EU referendum

How does the US see the EU referendum?

The New York Times gives a clear explanation of what the arguments and personalities are, enough to have a reasonable understanding from outside the country. It needs no hyperbole to show how destructive a Leave vote would be. Most independent economists and large businesses favor staying in, as do the most recent heads of Britain’s intelligence services. President Obama, Chancellor Angela Merkel of Germany and President Xi Jinping of China also want Britain to stay in. Not the French Front National, though. Retaining access to the free market would probably mean allowing free movement of citizens, making a mockery of the main emotional call for leave- No Immigrants! Most economists favor remaining in the bloc and say that an exit would cut growth, weaken the pound and hurt the City of London, Britain’s financial center. Even economists who favor an exit say that growth would be affected in the short and medium term, though they also say that Britain would be better off by 2030.

Their comment columns have noticed that support for Leave and for Trump in the US are similar phenomena, a wave of populism [concerning] a flood of migrants.

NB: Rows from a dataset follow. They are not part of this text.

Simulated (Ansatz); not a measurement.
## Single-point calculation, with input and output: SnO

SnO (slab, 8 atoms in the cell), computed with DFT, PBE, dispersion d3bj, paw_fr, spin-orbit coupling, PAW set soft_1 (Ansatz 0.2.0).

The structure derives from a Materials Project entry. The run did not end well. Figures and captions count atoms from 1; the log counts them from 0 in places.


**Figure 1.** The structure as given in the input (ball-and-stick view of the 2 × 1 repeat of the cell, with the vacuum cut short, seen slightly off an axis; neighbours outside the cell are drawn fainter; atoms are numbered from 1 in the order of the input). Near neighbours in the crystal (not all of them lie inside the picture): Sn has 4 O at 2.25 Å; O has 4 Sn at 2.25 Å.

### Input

The Fox News website does not seem to bother reporting the EU referendum much, just linking to a Leave-Supremacist article in the (British) Daily Telegraph. Downing Street is “panicked” over the EU referendum amid growing internal signs that support for the Leave campaign is surging, it quotes.

The Wall St Journal is giving full coverage, and Google shows their headlines: Investors flee banks in UK and EU, as Brexit jitters mount; UK’s Brexit referendum will leave deep scars; UK’s immigration unease animates Brexit vote; UK house prices set to fall on EU referendum- a bit of good news, there, people actually being able to afford houses, but often seen as bad; Killing of Jo Cox silences both sides ahead of UK vote.

ABC news does a bit of local colour, interviewing random people in the street, and crafts it into a shock headline and shock first few paragraphs- the most likely to be read- then further paragraphs showing it might not be that bad. In English Port, Immigration Drives Debate on EU Referendum… Don’t try to talk to Brian Hall about economics, trading blocs or the value of the British pound. He won’t listen. There’s one factor — and one factor only — shaping his view in the June 23 referendum on whether Britain should stay in the European Union: immigration. He’s tired of Eastern Europeans arriving on these shores, and he plans to use his vote to make that point. Yuck. However the article ends by saying Donna Marshall lost her job six months ago and is struggling to find work. She plans to vote “remain” because she thinks her chances of employment would suffer if Britain left the EU. The 53-year-old doesn’t see Eastern Europeans as a threat to future employment. “It doesn’t do us any harm to have more immigrants here,” Marshall said. “I have had coffee with refugees. They’ve had such terrible experiences, they’ve been shot and had their houses burned. They are not people seeking benefits, they want a better life.” I have met people who have conflated refugees and EU migration.

I wrote this, then read the NYT’s opinion piece showing the full horror of holding the referendum at all, leave alone voting leave. Isolation brings out the worst in Britain. And it never works.

I pray that more of us will follow Donna. I see my German friend, and am ashamed for my country.

New York Times Explaining the referendum. Britain’s Donald Trump moment. From Great Britain to Little England.

Fox News headline plus link.

ABC News in Dover.

Signac, La Salle a Manger

13 thoughts on “EU referendum

  1. I suspect Britain leaving the EU would harm Britain about as much as NZ was harmed when Britain joined the EU. You’d partially recover in time just as NZ has. We probably would have recovered better if we hadn’t had to face a collapse of agricultural prices caused by the dumping of subsidised produce from Europe (and to a lesser extent the USA) on world markets.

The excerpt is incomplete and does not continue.